Quarters Don’t Repeat, But They Sometimes Rhyme

Articles From: Interactive Brokers
Website: Interactive Brokers


Chief Strategist

Interactive Brokers

Most of us are familiar with the phrase “history doesn’t repeat, but it often rhymes.”  It is widely attributed to Mark Twain, though there is no actual evidence of him saying or writing it.  In thinking about the equity market’s stellar performance as October comes to a close, I realized that there was a certain familiarity to it.

Compare the following periods:

S&P 500, Q2 End / Q3 Start, Q3 End / Q4 Start

S&P 500, Q2 End / Q3 Start, Q3 End / Q4 Start

Source: Interactive Brokers

The performances of the equity market, as measured by the S&P 500 Index (SPX), in the June-July and September-October periods are remarkably similar.  Not only were the monthly falls and rises within one percent of each other, so are the monthly maximum high/low ranges.
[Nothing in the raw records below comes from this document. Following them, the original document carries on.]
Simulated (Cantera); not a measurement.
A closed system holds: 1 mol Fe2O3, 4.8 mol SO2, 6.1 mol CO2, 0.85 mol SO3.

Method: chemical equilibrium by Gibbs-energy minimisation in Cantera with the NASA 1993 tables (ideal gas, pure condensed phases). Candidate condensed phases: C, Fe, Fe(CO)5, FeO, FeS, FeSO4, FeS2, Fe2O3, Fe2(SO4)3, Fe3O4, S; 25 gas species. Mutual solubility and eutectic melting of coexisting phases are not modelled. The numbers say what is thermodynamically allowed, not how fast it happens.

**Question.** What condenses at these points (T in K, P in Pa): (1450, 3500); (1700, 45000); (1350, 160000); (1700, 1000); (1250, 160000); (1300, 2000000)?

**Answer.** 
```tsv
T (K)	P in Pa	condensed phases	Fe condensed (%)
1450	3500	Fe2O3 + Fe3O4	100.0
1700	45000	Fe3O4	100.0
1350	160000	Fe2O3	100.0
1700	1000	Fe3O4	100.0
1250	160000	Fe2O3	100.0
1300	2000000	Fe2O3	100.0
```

This could of course be a coincidence, but I doubt it.  Similar factors, economic and emotional, were in place as we ended one negative quarter and began another one with more optimism about earnings and Fed policy.

As we think back to late June and late September it appeared as though institutional managers were moving to lighten their exposures after negative quarters for both stocks and bonds.  In June, equities bounced – and many thought they had bottomed[i] – after a positive reaction to the FOMC meeting on June 15th.  Although stocks were bouncing, SPX was still down about 20% in the 2nd quarter, leading to cautious institutional positioning ahead of their quarterly reports. 

Things were a bit different in the 3rd quarter.  The June bounce continued through July earnings season and took another leg higher after the July 27th Fed meeting.  The rally ended abruptly in mid-August after Chairman Powell’s terse speech at Jackson Hole squelched the idea of a Fed pivot, and SPX closed at new lows as the quarter ended.  As the 3rd quarter ended, we had just seen the UK narrowly avert a meltdown in gilts.  Once those worries subsided, there was an opportunity for the dollar to ease and for risk assets to rally. 

In October, just as we saw in July, investors took a generally positive view towards corporate earnings.  That sentiment propelled equities higher.  Not all of them mind you, but enough to push up major indices by removing the direst fears about the effect of inflation and concerns about an undisclosed recession.  Market psychology was quite glum as we approached each of the past two earnings seasons, which meant that decent results had a greater than normal potential to push stocks upward.

Now we find ourselves with a fresh set of challenges, one of them unique to the 4th quarter.  We have an FOMC meeting on Wednesday.  SPX rose 5.3% in the three-day period following the July 27th meeting but fell 4.2% in the three-day period after the September 20th meeting.  With a seeming consensus that the Fed might signal a slowing rate cycle, if not a pause (now that a pivot is off the table), all eyes will be on the Fed’s messaging in the statement and the post-meeting press conference.  We have payrolls data on Friday, which will of course be too late to impact the week’s FOMC meeting, but closely watched nonetheless.  And of course the true outlier is the mid-term election that will be occurring a week from tomorrow.  Considering the parlous recent state of polling, it is not clear what to expect from the races for the House and Senate.

It seems that market performance this month has certainly rhymed with that of the prior earnings season.  I’ll end with another apocryphal quote, usually attributed tov Yankee great Yogi Berra: “It’s déjà vu all over again.”

Daily Chart Since March 1: SPX (blue/white), 10 Year Treasury Yield (red), US Dollar Index (green), with Vertical Lines at Quarter Ends

Daily Chart Since March 1: SPX (blue/white), 10 Year Treasury Yield (red), US Dollar Index (green), with Vertical Lines at Quarter Ends

Source: Bloomberg

[i] We did not, writing on June 27th: “Yes, we’ve had a nice short-term bottom, but I highly doubt that we’ve seen THE bottom.”